A recent investigation into social life at Duke revealed that yes, someone might seem like x, but you just have to get to know them to understand how they’re different from this preconceived notion.
Duke students interact with dozens of peers each day, whether within their solidified friend groups, their same-as-freshman-year clubs, or that Greek crew they always darty with. But a recent investigation by the Department of Sociology unequivocally concluded that the person your friends dislike might seem rude or arrogant or facetious, but that attitude changes once you really get to know them.
“She’s totally genuine,” said one sophomore respondent of a girl he was sleeping with. “I know she seems really condescending to everyone she meets, but once you get to know her, you realize your mistake right away.” Another student interviewed reported something similar. “My friends always stand there silently when I talk to [this guy], and I know they don’t like him. I keep telling them, though–if only they got to know him, they’d know–all those jokes about ‘feminazis’–he doesn’t really believe that.” The student shook her head in frustration as she fiddled with her “The Future is Female” button.
Among the hundreds of students surveyed, 100% said they knew someone who had an undeserved bad reputation. One senior put it perfectly. “Look–everyone is a jerk at one point or another. But the truth is, sometimes you have to put on a total façade. That’s just how the world works!” This student reported that he, like “everyone else” he knew, had two personalities that he switched between depending on the group he was with. Fully cognizant that he comes across as a “huge partier,” for instance, he likes to put on his “intellectual cap” from time to time and spew some “good ol’ philosophical bullshit.”
“You know–show the smart girls I value learning, my education, all that stuff,” he explained.
Some respondents went above and beyond, including anecdotes that captured the nuance of the situation. “I know people say she only hangs out with her other sisters, but she’s literally the most open-minded and understanding person–I literally can’t even tell you how many times she talks about how she wants to meet more people and get outside the Durham bubble,” said the junior, whose friend is just another “victim of false assumptions” based on her verbalized opinions and clear patterns of behavior.
“This crap about her being cliquey or whatever is so dumb,” she elaborated, who met [omitted] during rush freshman year and has stayed by her side ever since—from breakfast, lunch, and dinner to study sessions, power yoga, and super-exclusive parties. If only people would come to section more, she commented, they would really know this cliquey-ness is just a myth.

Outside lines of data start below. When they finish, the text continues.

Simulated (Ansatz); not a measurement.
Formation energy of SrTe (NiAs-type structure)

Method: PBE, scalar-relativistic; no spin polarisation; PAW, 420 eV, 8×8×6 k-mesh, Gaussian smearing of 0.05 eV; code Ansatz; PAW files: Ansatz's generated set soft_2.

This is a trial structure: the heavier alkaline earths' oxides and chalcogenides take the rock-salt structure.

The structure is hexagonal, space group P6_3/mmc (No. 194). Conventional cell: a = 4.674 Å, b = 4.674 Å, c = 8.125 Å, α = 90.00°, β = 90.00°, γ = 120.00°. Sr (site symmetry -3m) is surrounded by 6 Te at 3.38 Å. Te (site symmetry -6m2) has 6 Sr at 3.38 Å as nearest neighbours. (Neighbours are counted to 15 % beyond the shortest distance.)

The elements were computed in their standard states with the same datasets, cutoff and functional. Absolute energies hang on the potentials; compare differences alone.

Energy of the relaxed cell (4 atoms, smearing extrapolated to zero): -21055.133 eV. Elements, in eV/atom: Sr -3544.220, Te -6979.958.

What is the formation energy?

Another spoke of his roommate’s apparent Pratt-over-Trinity arrogance. “I know that’s the front he puts on, but [he]’s really a down-to-earth and super compassionate guy.” His roommate might call Philosophy majors unemployable and unskilled idealists, for example, but he’s “fully aware” that “those majors are obviously super hard too, probably.” When asked about his major, the student answered, “Yeah, so I’m ECE/BME with a focus in healthcare systems, but I’m probably gonna grab an easy CS minor while I’m at it.”
For such a smart and socially-aware student body, many undergrads agree, it’s a “ridiculous expectation” that we judge our peers by what they do, what they say, and “all that other tangible stuff.” Assuming people are shallow just because they refuse to engage about anything other than money, drugs, and their Goldman interview is just like associating irresponsibility with drinking the night before a 9:00 midterm.
The sample size of the investigation was large enough, reports the Department of Sociology, that the conclusions reached could be realistically applied to the remainder of the student body. As the abstract summarizes, “Most Duke students with a perceived personality archetype are actually totally different than said image.” In 99% of cases, getting to know the real personality behind the mask unveils a caring, passionate, and genuine individual who really acts in accordance with their values.
Monday Monday hopes this piece will enlighten Duke students to overcome their wildly flawed first impressions and rejoice in solidarity.